RT explores why Pelosi’s Taiwan visit is a big deal
US officials have been downplaying the significance of the possible visit to Taiwan by House Speaker Nancy Pelosi, alleging that China is overreacting. But from Beijing’s standpoint it’s a really big deal, as it exemplifies what they see as Washington’s erosion of the status quo that has existed for over four decades.
Pelosi, who is leading a congressional delegation on an Asian-Pacific trip this week, may spend a night in Taipei and meet Taiwan’s leader, Tsai Ing-wen, according to media reports. Beijing repeatedly warned against the possible visit, saying it would deal a major blow to relations between the nations.
RT’s Caleb Maupin probed why the views of China and America are so different.
Senior US officials preemptively blamed China for any possible conflict, arguing that Pelosi was not doing anything extraordinary.
“If the Speaker does decide to visit, and China tries to create some kind of crisis or otherwise escalate tensions, that would be entirely on Beijing,” US Secretary of State Antony Blinken stated.
Chinese officials treat Pelosi’s possible stop in Taiwan as an affront to its sovereignty. Beijing considers the island, which has been self-ruled since the Chinese civil war of the 1940s, as part of the nation of China, yet to be peacefully integrated with the mainland.
The US has acknowledged that there is only ‘One China’ since the 1970s and switched its diplomatic recognition from Taipei to Beijing in 1979, but maintained informal ties with the island.
The White House has distanced itself from Pelosi’s travel plans, saying the speaker was free to take such decisions regardless of what the executive branch wants.
But the Chinese government may well take it as an element of a wider hostile policy towards Beijing, Benjamin Chiao, a professor at the Paris School of Technology and Business, told RT.
“US policy right now is playing with fire,” he said, adding that within the last two years it “has been doing everything up to the point of violating or clearly rejecting the One China policy.”

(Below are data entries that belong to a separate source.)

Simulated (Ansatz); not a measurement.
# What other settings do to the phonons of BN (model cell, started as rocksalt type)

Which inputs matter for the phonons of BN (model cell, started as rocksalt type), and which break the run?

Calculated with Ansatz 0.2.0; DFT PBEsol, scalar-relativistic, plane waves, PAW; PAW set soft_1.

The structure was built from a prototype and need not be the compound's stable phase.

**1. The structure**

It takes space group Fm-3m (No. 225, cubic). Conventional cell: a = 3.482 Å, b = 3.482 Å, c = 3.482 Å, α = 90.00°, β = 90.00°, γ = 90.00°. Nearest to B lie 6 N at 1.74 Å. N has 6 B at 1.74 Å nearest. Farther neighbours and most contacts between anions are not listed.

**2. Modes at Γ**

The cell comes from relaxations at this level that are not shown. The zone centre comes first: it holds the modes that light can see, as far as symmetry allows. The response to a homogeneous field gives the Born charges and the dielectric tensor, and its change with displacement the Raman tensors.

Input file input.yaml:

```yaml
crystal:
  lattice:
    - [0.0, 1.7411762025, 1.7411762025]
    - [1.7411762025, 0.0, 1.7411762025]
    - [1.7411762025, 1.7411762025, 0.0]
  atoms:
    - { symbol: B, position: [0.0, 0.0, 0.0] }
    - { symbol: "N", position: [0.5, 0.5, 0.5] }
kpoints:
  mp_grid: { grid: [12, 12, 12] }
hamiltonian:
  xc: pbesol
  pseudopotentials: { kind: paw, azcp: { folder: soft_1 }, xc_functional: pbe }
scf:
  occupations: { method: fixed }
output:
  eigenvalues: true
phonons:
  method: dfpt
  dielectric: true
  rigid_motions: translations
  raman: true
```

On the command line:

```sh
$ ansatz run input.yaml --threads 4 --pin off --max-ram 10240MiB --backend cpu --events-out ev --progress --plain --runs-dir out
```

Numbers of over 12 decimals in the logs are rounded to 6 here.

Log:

As a recent example of the US treating Taiwan as a sovereign nation, Chiao recalled that Washington “invited Taiwan to the Summit of Democracies last year, which the Chinese side has repeatedly warned against.”
According to the analyst, Washington seems to be forcing China to concede in trade deals and its position on the Russia-Ukraine conflict. But, he added, China has not conceded and the US has had little option left but “to escalate the matter further.”
In recent years, the diplomatic, economic and military support that Taipei gets from Washington has been growing as the US ramped up its so-called great powers competition against China.
In May, President Joe Biden explicitly pledged to use the US military to defend Taiwan, which China took as a significant escalation. In June, a new bill was introduced in the US Congress which critics say would all but nullify the One China policy.
“The United States is hollowing out and blurring up the ‘One China’ policy,” Chinese representative to the US Qin Gang asserted last month during an Aspen Security Forum appearance. The principle is “the political foundation for China-US relations” and “the bedrock for peace and stability across the Taiwan Strait as well” he stressed.
US officials claim their commitment to the ‘One China’ policy is as strong as ever, but Beijing argues that American actions are tacitly encouraging Taiwan to declare its formal independence.